On October 5, 1994, in addition to attorney's fees already paid by Mr. Catalfumo on behalf of Mrs. Catalfumo, the trial court granted Mrs. Catalfumo's motion for temporary relief and ordered Mr. Catalfumo to pay $50,000.00 in attorneys' fees and $5,000.00 in accountant's fees. The court stated that it intended this award to be sufficient to pay the amounts owed and to take the case through trial.

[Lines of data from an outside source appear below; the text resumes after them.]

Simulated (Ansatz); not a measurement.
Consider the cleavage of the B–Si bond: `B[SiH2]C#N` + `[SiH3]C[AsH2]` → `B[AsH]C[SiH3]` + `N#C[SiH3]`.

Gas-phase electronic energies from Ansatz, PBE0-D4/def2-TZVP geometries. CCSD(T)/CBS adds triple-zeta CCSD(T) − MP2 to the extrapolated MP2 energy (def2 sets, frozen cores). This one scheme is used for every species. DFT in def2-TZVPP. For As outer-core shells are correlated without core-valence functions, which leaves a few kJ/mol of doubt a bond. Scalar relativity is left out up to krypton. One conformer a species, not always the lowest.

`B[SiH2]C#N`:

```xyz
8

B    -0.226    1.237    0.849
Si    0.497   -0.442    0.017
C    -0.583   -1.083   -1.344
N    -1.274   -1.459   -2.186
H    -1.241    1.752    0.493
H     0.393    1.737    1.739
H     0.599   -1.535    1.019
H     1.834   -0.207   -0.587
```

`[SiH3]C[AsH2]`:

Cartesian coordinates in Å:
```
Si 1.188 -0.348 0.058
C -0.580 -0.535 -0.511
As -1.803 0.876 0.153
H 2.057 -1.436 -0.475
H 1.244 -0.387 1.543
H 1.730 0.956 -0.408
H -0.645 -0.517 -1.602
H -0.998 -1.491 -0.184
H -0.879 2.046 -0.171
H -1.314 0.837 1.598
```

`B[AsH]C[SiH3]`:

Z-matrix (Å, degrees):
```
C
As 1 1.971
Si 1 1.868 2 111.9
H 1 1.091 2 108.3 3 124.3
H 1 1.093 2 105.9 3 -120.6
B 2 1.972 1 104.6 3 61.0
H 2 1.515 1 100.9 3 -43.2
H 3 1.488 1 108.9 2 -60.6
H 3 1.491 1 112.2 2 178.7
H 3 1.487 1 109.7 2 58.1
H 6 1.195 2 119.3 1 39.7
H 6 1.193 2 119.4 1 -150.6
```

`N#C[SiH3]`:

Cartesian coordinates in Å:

In June, 1994, Judge Wennet granted Mr. Catalfumo's motion to set the date of filing as the valuation date for equitable distribution. His order provided that the parties could present further argument on this question. On October 24-27, and December 5, 1994, the trial court conducted hearings on the equitable distribution, prejudgment interest, child support, and other disputed financial issues. Consistent with Judge Wennet's previous order, Judge Gross heard additional testimony and argument concerning the valuation date.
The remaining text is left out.